Voters say the near 700,000 residents of Washington, D.C. suffer from a peculiar though distinctly American form of political repression: they are taxed without representation in the U.S. Congress. A lawsuit filed on Monday morning aims to change all that.
The lawsuit alleges three constitutional violations: (1) denial of Equal Protection guaranteed by the Fourteenth Amendment; (2) denial of Due Process guaranteed by the Fifth and Fourteenth Amendments; and (3) infringement of the Right to Association guaranteed by the First Amendment.

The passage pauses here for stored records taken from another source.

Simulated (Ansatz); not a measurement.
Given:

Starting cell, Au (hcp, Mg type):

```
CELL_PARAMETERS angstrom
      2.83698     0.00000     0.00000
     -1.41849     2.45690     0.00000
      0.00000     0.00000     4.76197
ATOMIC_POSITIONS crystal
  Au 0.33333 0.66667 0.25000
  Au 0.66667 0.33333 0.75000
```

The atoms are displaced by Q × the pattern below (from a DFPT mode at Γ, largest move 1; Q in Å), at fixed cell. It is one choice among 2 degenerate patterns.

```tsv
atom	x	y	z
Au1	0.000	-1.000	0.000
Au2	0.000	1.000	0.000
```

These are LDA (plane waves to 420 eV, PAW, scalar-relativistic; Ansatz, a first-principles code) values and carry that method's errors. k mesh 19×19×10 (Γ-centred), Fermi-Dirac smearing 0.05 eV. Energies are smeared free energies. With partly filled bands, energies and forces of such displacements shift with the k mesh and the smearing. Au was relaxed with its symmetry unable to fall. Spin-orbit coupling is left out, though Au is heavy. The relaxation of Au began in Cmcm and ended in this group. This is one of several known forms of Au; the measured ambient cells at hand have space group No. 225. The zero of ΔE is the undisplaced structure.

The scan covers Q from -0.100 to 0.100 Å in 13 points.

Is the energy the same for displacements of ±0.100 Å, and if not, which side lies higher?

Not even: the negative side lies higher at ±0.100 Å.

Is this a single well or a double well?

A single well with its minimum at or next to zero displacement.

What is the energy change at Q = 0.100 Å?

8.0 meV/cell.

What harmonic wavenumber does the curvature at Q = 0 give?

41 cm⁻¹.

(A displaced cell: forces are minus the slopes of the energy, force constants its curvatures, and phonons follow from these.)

The 10 named plaintiffs live in various wards throughout the District of Columbia. Through the lawsuit they intend to represent the “more than 690,000 United States citizens who are also residents” of the district who are currently disenfranchised. According to the filing, “Plaintiffs are united in their desire to secure and exercise their fundamental right as citizens of this country: the right to fully participate in the electoral franchise and secure voting representation in Congress.”
Washington, D.C. currently has one elected “delegate” who serves in the U.S. House of Representatives. This delegate, Eleanor Holmes Norton (D), currently has many of the same powers as all other members of Congress except for one fairly conspicuous one: she does not have the right to vote on legislation on the House floor. Notably, Congress has vacillated between allowing D.C.’s non-voting delegate to vote in exactly one congressional committee–the one which schedules all the House votes that the delegate is never allowed to actually vote on.
Merely allowing D.C. one non-voting delegate, the lawsuit claims, violates the constitutional principle that voting is a “fundamental” right encapsulated by another constitutional principle: “one person, one vote.”
In language redolent of the first American revolutionaries the plaintiffs charge:
[T]he right to voting representation in Congress has been wrongfully denied to the Americans who live in the District of Columbia, the Capital of the Free World, since the federal government officially took control of the District as the country’s national capital…
The lawsuit continues, noting that “Members of Congress have correctly concluded that Congress has the constitutional authority to provide voting representation in Congress to District residents under the ‘District Clause’…of the U.S. Constitution.”
And this denial, the lawsuit points out, is aberrational.
“Notwithstanding that recognition, Congress continues to deny the hundreds of thousands of Americans of voting age in the District their fundamental voting rights,” the filing notes. “[I]t continues to do so despite the fact that other American citizens who live on federal enclaves exercise their right to vote because Congress has taken action that requires States to permit them to vote even though they live on federal land.”
The lawsuit also notes that D.C. residents previously had the right to vote with representation in Congress but that these rights were curtailed by Congress and never restored.
The filing offers a brief history lesson:
Between 1790 and 1800, before the federal government took control of the territory ceded by Maryland and Virginia, Americans who had been citizens of Maryland and Virginia prior to the cession continued to exercise their right to vote for representation in both houses of Congress. In 1793 and 1794, in fact, District resident Uriah Forrest served in Congress with full voting rights. When the United States assumed jurisdiction over the District, District residents lost voting representation in Congress as a result of Congress’s failure to take action.
This loss of representation is laid at the feet of Congress in the filing.
“It was congressional action…not action by the Framers…that effectively deprived District residents of their right to vote for full voting representation in Congress,” the filing alleges. “Although Congress has acknowledged its power under the District Clause to grant back to the District residents the right to full voting representation, Congress has failed to act, and that power has lain dormant since 1800.”
The plaintiffs are requesting various forms of relief including a declaratory judgment be issued that asserts D.C. residents’ right to vote for representation in the U.S. House and Senate. Another request is that D.C.’s non-voting delegate be granted all the “powers and privileges afforded” to other House members.
The lawsuit also demands that Congress be given “a reasonable period of time” to address those requested declaratory judgments in order “to fashion a constitutional remedy” that grants D.C. residents the right to vote for members of the Senate–up to and including making D.C a state of the Union.
In the absence of such action, however, the lawsuit asks for various injunctions against various administration officials and congressional Republicans. These requested injunctions would, among other things, force the powers that be to accept D.C.’s delegate as a full-voting member of the House and force the Senate to accept any theoretical senators chosen by D.C. residents in the future.